Once you've done your time, what conceivable argument is there for not being allowed to participate in democracy again?

(What argument is there for not being allowed to participate while doing time? Are we afraid somebody will organize a prisoner voting bloc to pass some law favorable to them?)

This particular story had a happy ending; the guy in question had just discovered that in his state, he was in fact eligible to vote again. There was joy radiating from my screen, I swear. This is a guy who desperately cares about his country, who wants to do everything he can to be a part of it again. Denying ex-felons the right to vote, as far as I can see, only serves to ostracize them further, and hinder them from becoming productive members of society again.

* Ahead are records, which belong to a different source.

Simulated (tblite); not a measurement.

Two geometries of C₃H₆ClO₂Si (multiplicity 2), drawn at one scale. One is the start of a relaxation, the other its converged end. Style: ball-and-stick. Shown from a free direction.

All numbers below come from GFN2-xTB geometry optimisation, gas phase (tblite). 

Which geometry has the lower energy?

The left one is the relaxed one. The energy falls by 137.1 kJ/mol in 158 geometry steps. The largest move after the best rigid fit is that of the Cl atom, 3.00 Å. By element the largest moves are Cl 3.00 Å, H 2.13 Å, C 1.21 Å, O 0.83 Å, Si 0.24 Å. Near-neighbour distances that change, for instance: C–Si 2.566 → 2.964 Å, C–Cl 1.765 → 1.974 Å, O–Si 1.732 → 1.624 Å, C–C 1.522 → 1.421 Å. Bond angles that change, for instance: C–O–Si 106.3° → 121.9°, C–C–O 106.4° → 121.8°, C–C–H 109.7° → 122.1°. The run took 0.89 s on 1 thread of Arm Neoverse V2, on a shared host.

[identity profile] nojojojo.livejournal.com 2008-10-22 07:55 pm (UTC)(link)
The rationale behind it is generally that felons have abrogated their responsibility to society by committing especially heinous crimes, so therefore don't deserve to have a say in what that society does. In principle this actually makes a kind of sense to me. Someone who's killed another person (except by total accident) has shown a basic lack of judgment and caution; I don't want that person having a say in how the rest of us live our lives. Even if they've gone to prison -- hell, especially if they've gone to prison, because our prison system doesn't reform criminals, it makes them worse.

The problem is how felon disenfranchisement is implemented in practice. For one thing, the definition of a felony varies wildly across states, to the point that the crimes often aren't particularly heinous or society-damaging. In some states possessing a small amount of marijuana counts as a felony, while possessing an equal amount of cocaine (a much more damaging drug, but one used more often by the wealthy than the poor) does not. I used to live in a state where the theft or damage of any property over $250 counted as a felony. The law dated from way back when $250 was a lot of money, but these days $250 is nothing. If I borrow a friend's XBox and somehow screw it up, and that friend gets mad at me and calls the cops, I could lose my right to vote. Somehow that doesn't strike me as a heinous crime against society, yet that's how it works.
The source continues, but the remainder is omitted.